Skandhas (Sanskrit) or khandhas (Pāḷi) means “heaps, aggregates, collections, groupings”.[1] In Buddhism, it refers to the five aggregates concept that asserts five elements constitute and completely explain a living being’s mental and physical existence.[2][3][4] The five aggregates or heaps are: matter or body (rupa), sensations or feelings (vedana), perceptions (samjna), mental formations (sankhara), and consciousness (vijnana).[5][6][7]
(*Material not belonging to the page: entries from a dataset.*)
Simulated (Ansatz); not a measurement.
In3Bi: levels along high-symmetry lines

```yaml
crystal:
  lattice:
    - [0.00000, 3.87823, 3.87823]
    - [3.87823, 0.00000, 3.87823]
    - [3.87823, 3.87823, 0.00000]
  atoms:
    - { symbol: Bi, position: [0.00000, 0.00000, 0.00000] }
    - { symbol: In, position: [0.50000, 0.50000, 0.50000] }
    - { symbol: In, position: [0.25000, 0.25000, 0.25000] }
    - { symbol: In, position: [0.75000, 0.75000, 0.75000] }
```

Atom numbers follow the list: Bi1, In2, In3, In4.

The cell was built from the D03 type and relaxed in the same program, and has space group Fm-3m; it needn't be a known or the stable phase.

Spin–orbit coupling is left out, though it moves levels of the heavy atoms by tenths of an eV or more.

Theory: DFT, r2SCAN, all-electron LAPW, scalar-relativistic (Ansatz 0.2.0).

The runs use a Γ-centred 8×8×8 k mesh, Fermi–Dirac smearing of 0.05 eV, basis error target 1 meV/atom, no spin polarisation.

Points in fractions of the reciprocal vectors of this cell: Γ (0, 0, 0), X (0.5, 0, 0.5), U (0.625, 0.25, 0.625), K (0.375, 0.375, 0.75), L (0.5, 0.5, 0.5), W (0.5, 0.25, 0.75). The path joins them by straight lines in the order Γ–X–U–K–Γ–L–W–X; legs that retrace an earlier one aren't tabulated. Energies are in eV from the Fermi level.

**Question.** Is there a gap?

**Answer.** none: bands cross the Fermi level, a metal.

The skandhas explain what is a “being or individual”, and the skandhas theory complements the anatta doctrine of Buddhism which asserts that all things and beings are without self.[8][3][9] The anatta and “five aggregates” doctrines are part of the liberating knowledge in Buddhism, wherein one realizes that there is no-self, a being is five aggregates, each of which are “not I, and not my self”, and each of the skandha is empty, without substance.[10][11]
In the Theravada tradition, suffering arises when one identifies with or clings to an aggregate. This suffering is extinguished by relinquishing attachments to aggregates. The Mahayana tradition asserts that the nature of all aggregates as intrinsically empty ofindependent existence. The skandhas concept to explain a thing or being is unique to Buddhism among major Indian religions, and is not shared by Hinduism and Jainism which believe that a living being has a soul, metaphysical self.[12][13]